How the Ashland BRT Would Change Chicago

The proposed Ashland Bus Rapid Transit line in Chicago, the latest effort in an ambitious multi-modal transportation investment plan by Mayor Rahm Emanuel and former Chicago DOT Commissioner Gabe Klein, is a game changer for an already unique city.

1 minute read

February 28, 2014, 1:00 PM PST

By James Brasuell @CasualBrasuell


Matt Dellinger’s analysis begins with a description of Chicago’s unique qualities as an urban metropolis. First of all, Chicago is both car­-oriented and transit-­friendly, which explains why its recent plan for bus-rapid transit along Ashland Avenue became controversial. And, “[the] planned 16­-mile Ashland BRT would affect a cross­-section of Chicago that contains all of the city's ethnicities, income levels, and zoning types.”

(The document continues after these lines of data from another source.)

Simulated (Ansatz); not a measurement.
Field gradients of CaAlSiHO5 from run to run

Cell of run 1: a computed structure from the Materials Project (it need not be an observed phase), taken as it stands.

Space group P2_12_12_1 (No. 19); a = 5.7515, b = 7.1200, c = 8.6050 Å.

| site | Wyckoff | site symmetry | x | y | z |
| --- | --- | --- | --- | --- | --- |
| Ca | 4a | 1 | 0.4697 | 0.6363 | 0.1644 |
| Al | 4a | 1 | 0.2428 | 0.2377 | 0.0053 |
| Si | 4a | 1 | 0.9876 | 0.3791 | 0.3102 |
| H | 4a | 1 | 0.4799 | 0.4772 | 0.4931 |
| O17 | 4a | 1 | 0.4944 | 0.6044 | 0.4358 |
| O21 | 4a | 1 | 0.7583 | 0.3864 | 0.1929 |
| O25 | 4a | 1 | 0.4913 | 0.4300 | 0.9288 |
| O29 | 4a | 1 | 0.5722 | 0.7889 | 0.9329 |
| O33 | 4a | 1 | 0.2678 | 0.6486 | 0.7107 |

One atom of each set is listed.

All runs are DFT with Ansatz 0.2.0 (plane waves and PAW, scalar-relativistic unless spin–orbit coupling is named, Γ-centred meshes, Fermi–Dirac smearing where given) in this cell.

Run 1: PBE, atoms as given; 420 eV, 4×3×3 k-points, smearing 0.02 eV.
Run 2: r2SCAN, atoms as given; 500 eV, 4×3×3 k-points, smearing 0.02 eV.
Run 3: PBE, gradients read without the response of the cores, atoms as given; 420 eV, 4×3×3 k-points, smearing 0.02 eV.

The benefits of the line are to provide a north­-south transit corridor to connect the L lines without passing through downtown. The BRT proposal is a low-cost alternative to “a new rail link, the ‘Circle Line,’ which would have required new subway and elevated track at a cost of over a billion dollars,” reports Dellinger.

Most of Dellinger’s copy is devoted to sharing the voices of the project’s many proponents and opponents; both sides are reacting from an assumption that the proposed BRT would effect a fundamental change in the city of Chicago.